Expected Duration and Coursework of an MBA Program
MBA students have the option of completing the entire MBA degree program on campus, online, or a combination of the two, called a hybrid program, depending on the university. Many working professionals find the online or hybrid option most attractive because it allows the flexibility they need to continue working and meeting other responsibilities.
Then there is the matter of whether attending part-time or full-time or completing an accelerated MBA program. Ramapo College of New Jersey describes these options as follows:
- Part-time MBA program: This is a good option for those who do not have the time or money to devote to a full-time MBA program. Most schools that offer a part-time MBA program require students to complete it within a determined period. Five years is standard, although most part-time students finish much sooner than that. Students take the same courses as their full-time counterparts but fewer courses each term.
- Full-time MBA program: This program generally takes two years to complete, regardless of its format. These programs may take place on campus evenings and weekends or online. Students will typically complete similar first-year courses as other students even if they chose a specific concentration. Elective courses would come in the second year.

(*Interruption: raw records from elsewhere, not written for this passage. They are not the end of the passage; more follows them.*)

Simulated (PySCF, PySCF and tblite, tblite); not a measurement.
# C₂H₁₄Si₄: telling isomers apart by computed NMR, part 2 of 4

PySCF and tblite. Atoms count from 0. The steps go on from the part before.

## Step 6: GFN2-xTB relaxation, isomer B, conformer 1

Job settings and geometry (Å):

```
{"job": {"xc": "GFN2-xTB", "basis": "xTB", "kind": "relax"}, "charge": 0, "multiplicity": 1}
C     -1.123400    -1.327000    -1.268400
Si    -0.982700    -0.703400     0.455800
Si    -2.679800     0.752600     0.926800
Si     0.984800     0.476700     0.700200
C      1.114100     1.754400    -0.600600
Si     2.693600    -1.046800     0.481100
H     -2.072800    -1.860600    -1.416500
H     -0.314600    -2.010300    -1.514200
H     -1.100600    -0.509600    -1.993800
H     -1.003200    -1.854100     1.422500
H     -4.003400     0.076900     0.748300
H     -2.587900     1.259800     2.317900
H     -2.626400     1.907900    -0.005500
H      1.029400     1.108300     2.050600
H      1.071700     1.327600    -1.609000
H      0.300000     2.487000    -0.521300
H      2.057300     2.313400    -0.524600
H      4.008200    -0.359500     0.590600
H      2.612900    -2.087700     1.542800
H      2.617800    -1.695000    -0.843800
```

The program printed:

- Accelerated MBA program: Accelerated programs allow students to complete their MBA degree and begin earning a return on their investment faster. Programs are typically full-time, and students should expect to understand the coursework more quickly because classes run fewer weeks than those of typical MBA programs. This is a demanding track but a good option for those who want to finish school as quickly as possible.
The time it takes to complete an MBA depends on the specifics of the program and whether students opt to complete courses full-time, part-time, or at an accelerated pace. The typical timeline for a full-time MBA is two years, a part-time MBA program can be completed over three to four years, and an accelerated program could be as short as one year.
The following core coursework at the University of North Carolina Chapel Hill’s Kenan-Flagler Business School is typical of what students can expect from most MBA programs:
- Business communication
- Business strategy
- Management and leadership
An MBA is an investment that can pay off in tangible and intangible ways. Deciding to enroll in a program is the first of many big decisions MBA students will face. Taking the time to research all options is the best thing prospective MBA candidates can do for themselves.